Yesterday I read a blog post on inthefrow about getting back into old hobbies. It reminded that I haven’t done anything textiles/sewing related for a long time and that I don’t spend enough time writing just for fun.
Sewing is something I’ve been doing from a young age. It began with me and my sister using fabric scraps to hand sew dolls clothes then when I was 9 I joined the sewing club at school where I first learnt to hand embroider. As I got older Textiles was always a subject I enjoyed and did best in at school.
Last year in January I got my very own sewing machine and I was so happy as I had wanted one for a very long time. Fast forward to present day and I haven’t used my machine since August. The feeling I get when I’m creating something is amazing and I miss it. I already have a few things I want to make or alter I just need to get to it.
I spend more time thinking about writing than I do actually writing. I was recently inspired to start writing fiction again as I haven’t done so since secondary school. It won’t be for my blog, it’ll be for me and for fun. In terms of blog posts I have an ever-growing list of 40+ ideas but I rarely get round to actually writing them out.

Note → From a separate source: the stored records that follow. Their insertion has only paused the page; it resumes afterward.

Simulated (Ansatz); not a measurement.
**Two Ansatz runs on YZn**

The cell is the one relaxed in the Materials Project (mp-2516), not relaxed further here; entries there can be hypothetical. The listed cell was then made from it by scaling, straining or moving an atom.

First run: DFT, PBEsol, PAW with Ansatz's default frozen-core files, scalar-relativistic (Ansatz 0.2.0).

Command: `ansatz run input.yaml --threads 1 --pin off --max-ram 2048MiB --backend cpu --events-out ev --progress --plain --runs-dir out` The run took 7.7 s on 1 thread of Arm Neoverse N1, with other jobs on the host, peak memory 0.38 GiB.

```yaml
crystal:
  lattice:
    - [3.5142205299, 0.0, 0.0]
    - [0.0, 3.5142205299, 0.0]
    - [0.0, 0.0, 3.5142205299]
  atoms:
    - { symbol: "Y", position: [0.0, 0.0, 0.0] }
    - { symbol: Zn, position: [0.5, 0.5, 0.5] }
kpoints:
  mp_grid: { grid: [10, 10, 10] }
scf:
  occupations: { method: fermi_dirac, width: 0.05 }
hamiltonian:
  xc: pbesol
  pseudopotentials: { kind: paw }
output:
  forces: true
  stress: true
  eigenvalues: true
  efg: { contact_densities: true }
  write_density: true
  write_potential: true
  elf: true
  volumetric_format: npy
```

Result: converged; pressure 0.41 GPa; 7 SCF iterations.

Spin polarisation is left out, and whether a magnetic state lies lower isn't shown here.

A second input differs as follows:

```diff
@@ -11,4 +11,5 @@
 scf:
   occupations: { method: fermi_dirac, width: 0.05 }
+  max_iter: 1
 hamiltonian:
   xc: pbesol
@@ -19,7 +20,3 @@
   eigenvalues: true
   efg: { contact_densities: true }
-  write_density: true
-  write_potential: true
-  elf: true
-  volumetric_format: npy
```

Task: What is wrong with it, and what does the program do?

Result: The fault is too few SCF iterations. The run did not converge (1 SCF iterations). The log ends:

Procrastination is one of the reasons I haven’t been pursuing my interests as much I as could have been. I want to be good at the things I do but I constantly worry that I won’t be (it’s a vicious circle!) and sometimes it ends up seeming better to not bother than to try and feel disappointed.
I’ve felt like that with many things in life but it’s only now when I’ve done some reflection and become consciously aware of the habit, that I am able to realise it is something I have to work on.
I want to end this post with a quote from a book by Paul Arden:
“Aim beyond what you are capable of. Try things you are incapable of. Make your vision a reality.”